A Capacity for Surprise

A Capacity for Surprise

For much of our waking life we operate on System 1, or we at least allow System 1 to be in control of many of our actions, thoughts, and reactions to the world around us. We don’t normally have to think very hard about our commute to work, we can practically walk through the house in the early morning on our way to the coffee machine with our eyes closed, and we can nod to the Walmart greeter and completely forget them half a second after we have passed. Most of the time, the pattern of associated ideas from System 1 is great at getting us through the world, but occasionally, something happens that doesn’t fit the model. Occasionally, something reveals our capacity for surprise.

 

Seeing someone juggling in the middle of the shopping isle in Walmart would be a surprise (although less of a surprise in a Walmart than in some other places). Stepping on a stray Lego is an unwelcome early morning pre-coffee surprise, as is an unexpected road closure on our commute. These are examples of large surprises in our daily routine, but we can also have very small surprises, like when someone tells us we will be meeting with Aaron to discuss our personal financial plan, and in walks Erin, surprising us by being a woman in a position we may have subconsciously associated with men.

 

“A capacity for surprise is an essential aspect of our mental life,” writes Daniel Kahneman in his book Thinking Fast and Slow, “and surprise itself is the most sensitive indication of how we understand our world and what we expect from it.”

 

Because so much of our lives is in the hands of System 1, we are frequently surprised. If we consciously think about the world and the vast array of possibilities at any moment, we might not be too surprised at any given outcome. We also would be paralyzed by trying to make predictions of a million different outcomes for the next five minutes. System 1 eases our cognitive load and sets us up for routine expectations based on the model of the world it has adapted from experience. Surprise occurs when something violates our model, and one of the best ways to understand what that model looks like is to look at the situations that surprise us.

 

Bias is revealed through surprise, when an associated pattern is interrupted by something that we were not expecting. The examples can be harmless, such as not expecting a friend to answer the phone sick, with a raspy and sleepy voice. But often our surprise can reveal more consequential biases, such as when we are surprised to see a person of a racial minority in a position of authority. It might not seem like much, but our surprise can convey a lot of information about what we expect and how we understand the world, and other people might pick up on that even if we didn’t intend to convey a certain expectation about another person’s place in the world. We are constantly making predictions about what we will experience in the world, and our capacity for surprise reveals the biases that exist within our predictions, saying something meaningful about what our model of the world looks like.

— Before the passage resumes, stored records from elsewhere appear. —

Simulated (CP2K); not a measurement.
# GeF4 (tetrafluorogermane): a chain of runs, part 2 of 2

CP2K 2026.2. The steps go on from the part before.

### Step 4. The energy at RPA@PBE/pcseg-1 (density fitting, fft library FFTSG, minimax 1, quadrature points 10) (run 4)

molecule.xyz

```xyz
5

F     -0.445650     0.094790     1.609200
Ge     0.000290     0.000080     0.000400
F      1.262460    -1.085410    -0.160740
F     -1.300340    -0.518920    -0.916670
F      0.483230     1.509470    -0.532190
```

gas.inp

Building Models and Examining the World and Our Thoughts

This morning listening to an episode of Conversations with Tyler, Russ Roberts, the guest on the show said something that really stood out to me, “I used to believe that…my models described the world, as opposed to gave me insight into the world.” We operate in a world where there is no way for us to ever have complete information. There is simply too much data, too much information, to much stuff going on all around us for our brains to perfectly absorb everything in a reasonable and coherent way.

 

You do not notice every blink, you could never possibly understand every chemical’s smell that makes up the complex aroma of your coffee, and you can’t hold every variable for that big business decision in your head at the same time. Instead, our brains filter out information that does not seem relevant and we key in on what appears to be the main factors that influence the world around us. We build models that sometimes seem like they describe the world with spectacular clarity, but are only a product of our brain and the limited space for information that we have. Our models do not reflect reality and they are not reality, but they can give us an insight into reality if we can build them well.

 

No matter what, we are going to operate on these models in our daily lives. We develop a sense of what works, what will bring us happiness, what will create well-being, and how we will find success. We pursue those things that fit in our model, toss those things that don’t fit in the model to the side, and somewhere along the line begin to believe that our model is reality and criticize everyone who has a model that doesn’t seem to jive with ours.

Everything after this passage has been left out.